Forum Journal & Forum Focus

President`s Report 2007 

12-09-2015 17:35

We meet in a city that is the very symbol of reinvention. For us, Pittsburgh is also a living laboratory—the place where preservation pioneers have developed and perfected many of the techniques that are now part of every preservationist’s toolkit. I encourage you to take full advantage of all that Pittsburgh has to offer—and to use what you learn here to make preservation work more effectively in your own hometown.

It’s particularly fitting that we’re in Pittsburgh this year, because this is the anniversary year for some of the most important legislative milestones in preservation history. First, 2006 is the 100th anniversary of the Antiquities Act, which greatly expanded the federal role in preservation by authorizing the president to protect historic structures and archeological sites on federally owned land by designating them national monuments.

Today we have extra reason to be grateful for this law in light of growing concern over the future of historic resources on our public lands. I’ll have more to say about this later. Also marking an anniversary is the 1966 Department of Transportation Act. Section 4(f) of this Act is the strongest federal preservation law on the books. It has saved many historic sites from being paved over or otherwise harmed by transportation projects in the 40 years since it was enacted— and just last year, with your help, we fought successfully to keep these protections essentially intact.

The Tax Reform Act of 1976 is 30 years old this year. This first legislation to offer a federal income tax credit for the rehabilitation of historic buildings didn’t generate much rehab activity—but it laid the groundwork for better incentives that have sparked billions of dollars in private-sector investment and returned thousands of historic buildings to productive use.

Finally, the National Historic Preservation Act marks its 40th anniversary in 2006. By establishing the National Register of Historic Places, creating the President’s Advisory Council on Historic Preservation, mandating the appointment of state and tribal historic preservation officers, and setting up a system of federal grants to support their work, this law laid the foundation for much of our work in preservation today.

The people responsible for drafting and enacting these laws were giants. All of us who work in preservation today stand on their shoulder — which means we’re in an excellent position to continue the work they started. And that’s exactly what we’ve been doing in the past year.

Hurricane Recovery Efforts

Our 2005 conference in Portland took place a month after Hurricane Katrina slammed into the Gulf Coast. I’d like to give you an update on what’s been accomplished there. Even before the floodwaters receded, we made contact with some important allies: the state historic preservation offices in Louisiana and Mississippi, the statewide Mississippi Heritage Trust, and the Preservation Resource Center of New Orleans. Out of our discussions came a decision to join forces in a three-pronged response:

  • a media campaign to tell people about the importance of preserving the heritage and cultures that make the Gulf Coast region unique;
  • a comprehensive hands on effort to get information to homeowners, assess conditions, and develop effective on-the-ground responses; and
  • a legislative agenda to provide the financial tools needed for recovery.

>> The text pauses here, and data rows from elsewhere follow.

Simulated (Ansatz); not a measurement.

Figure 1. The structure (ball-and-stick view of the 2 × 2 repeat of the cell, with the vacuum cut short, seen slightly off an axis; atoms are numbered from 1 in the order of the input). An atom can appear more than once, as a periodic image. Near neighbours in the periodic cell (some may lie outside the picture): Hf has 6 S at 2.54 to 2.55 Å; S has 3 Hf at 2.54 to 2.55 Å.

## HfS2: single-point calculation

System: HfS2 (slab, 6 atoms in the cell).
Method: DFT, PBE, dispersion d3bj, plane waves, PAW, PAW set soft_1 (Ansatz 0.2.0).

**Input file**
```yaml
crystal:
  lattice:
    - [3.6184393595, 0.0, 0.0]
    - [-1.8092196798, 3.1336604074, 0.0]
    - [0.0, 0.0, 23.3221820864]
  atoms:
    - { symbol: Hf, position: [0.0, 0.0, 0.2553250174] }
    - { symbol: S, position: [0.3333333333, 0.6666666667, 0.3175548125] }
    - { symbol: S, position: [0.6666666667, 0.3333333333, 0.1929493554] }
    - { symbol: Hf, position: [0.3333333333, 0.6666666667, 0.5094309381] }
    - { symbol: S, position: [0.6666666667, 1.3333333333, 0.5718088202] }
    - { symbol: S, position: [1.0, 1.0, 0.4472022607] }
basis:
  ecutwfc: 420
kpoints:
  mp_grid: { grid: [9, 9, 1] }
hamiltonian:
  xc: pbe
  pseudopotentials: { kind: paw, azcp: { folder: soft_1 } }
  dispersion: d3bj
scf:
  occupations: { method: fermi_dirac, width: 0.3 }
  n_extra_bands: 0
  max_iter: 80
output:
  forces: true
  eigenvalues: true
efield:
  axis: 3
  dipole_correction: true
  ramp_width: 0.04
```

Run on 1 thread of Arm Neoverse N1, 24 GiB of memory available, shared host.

Very early on, we took the unprecedented step of establishing field offices on the Gulf Coast so that we could monitor developments more closely and deliver needed services more promptly. Today our on-the-ground representatives in New Orleans and Mississippi are providing invaluable help to communities in need—and representing the National Trust in a way that should make all of us proud.

To address our concern that damaged buildings might be demolished needlessly, we put out an urgent call for volunteers—and got an amazing response. Since last October we have had a volunteer team on the ground in New Orleans almost every week— an extraordinary effort that has involved nearly 1,000 people. Those with the necessary technical expertise have worked with FEMA, the SHPO, and the City to assess the structural condition of damaged buildings—and they’ve found that many of those previously slated for demolition can be saved. Volunteer architects and engineers have done walk-through inspections, giving homeowners advice and a written report prioritizing what needs to be done. Others have helped distribute tarps, buckets of cleaning materials, and thousands of packets of information on mold remediation and other procedures.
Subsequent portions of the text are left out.